Paris is one of the most beautiful cities in the world and a center for architecture, history, food, fashion and, of course, art. The Louvre, the Pompidou, the Orsay. Some cities have one great museum. Others, like Paris, have ones that you can get lost in for days. Here is a quick guide to the ones you should not miss.
Spanning works from the classical world to the Renaissance, the Louvre is a mindboggling encapsulation of human artistic achievement. The buildings themselves, several wings named for famous historical figures, are works of stunning magnificence that surround a central courtyard with the now iconic pyramid entrance. The Louvre is not a place to be taken in during one visit, it’s just too gigantic. It is a place to savor again and again. Wear comfortable shoes and don’t be over ambitious. Pick a few periods and wander from room to room. The famous Venus de Milo and Mona Lisa always attract large crowds, but you may find that some of the endless galleries can be deserted.
34-36 quai du Louvre, 1e
33 (0) 1-40-20-53-17
Metro – Palais-Royal-Musée du Louvre (not the Louvre-Rivoli)
9am – 6pm Sun, Mon, Thurs, Sat
9am – 10pm Weds & Fri
€911(adults), €6 evenings after 6pm (special exhibits extra)
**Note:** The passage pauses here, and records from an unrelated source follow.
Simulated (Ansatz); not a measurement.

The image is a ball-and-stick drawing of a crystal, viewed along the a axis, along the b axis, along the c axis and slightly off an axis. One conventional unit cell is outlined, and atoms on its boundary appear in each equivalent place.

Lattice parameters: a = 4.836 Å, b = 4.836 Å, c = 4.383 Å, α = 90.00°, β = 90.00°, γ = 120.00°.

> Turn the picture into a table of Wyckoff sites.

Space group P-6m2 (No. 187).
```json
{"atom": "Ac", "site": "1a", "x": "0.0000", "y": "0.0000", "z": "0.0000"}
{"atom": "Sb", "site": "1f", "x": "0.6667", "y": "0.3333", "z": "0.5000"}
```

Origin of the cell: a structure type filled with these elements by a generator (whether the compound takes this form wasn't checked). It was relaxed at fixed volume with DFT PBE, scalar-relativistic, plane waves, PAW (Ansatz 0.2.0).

Free first Sunday of every month
Across the Seine from the Louvre is the Musée d’Orsay, housed in the former Gare d’Orsay railway station. This museum houses the most comprehensive collection of Impressionists anywhere in the world in a setting that is simply spectacular. All the greats are here – Monet, Degas, Gauguin, Pissarro, Van Gogh, Cézanne, Manet and Renoir – with often comprehensive coverage. Make sure to go to the top of the museum and look down from the gangway to get a sense of how the former station was laid out.
62, rue de Lille, 75343 Paris 7e
33 (0) 1-40-49-48-14
Metro to Solferino and RER to Musee d’Orsay
9:30am – 6pm Tues, Weds, Fri – Sun,
9:30am – 9:45pm Thurs
€9 (adults), 18 and under – free
€5.50 after 4:15pm (except Thurs) and after 6pm on Thursdays
Joint ticket with the Rodin Museum (same day admission) €12
A building turned inside out, the ultra-modern Pompidou was infamously plunked down in the middle of an old Parisian neighborhood and is still completely out of character for the area. Nonetheless, the museum has become an important showcase for modern and contemporary art. It recently underwent an extensive overhaul and now displays its 20th and 21st century collections chronologically. The rooftop café has great views of the city and riding the exterior escalators is a trip.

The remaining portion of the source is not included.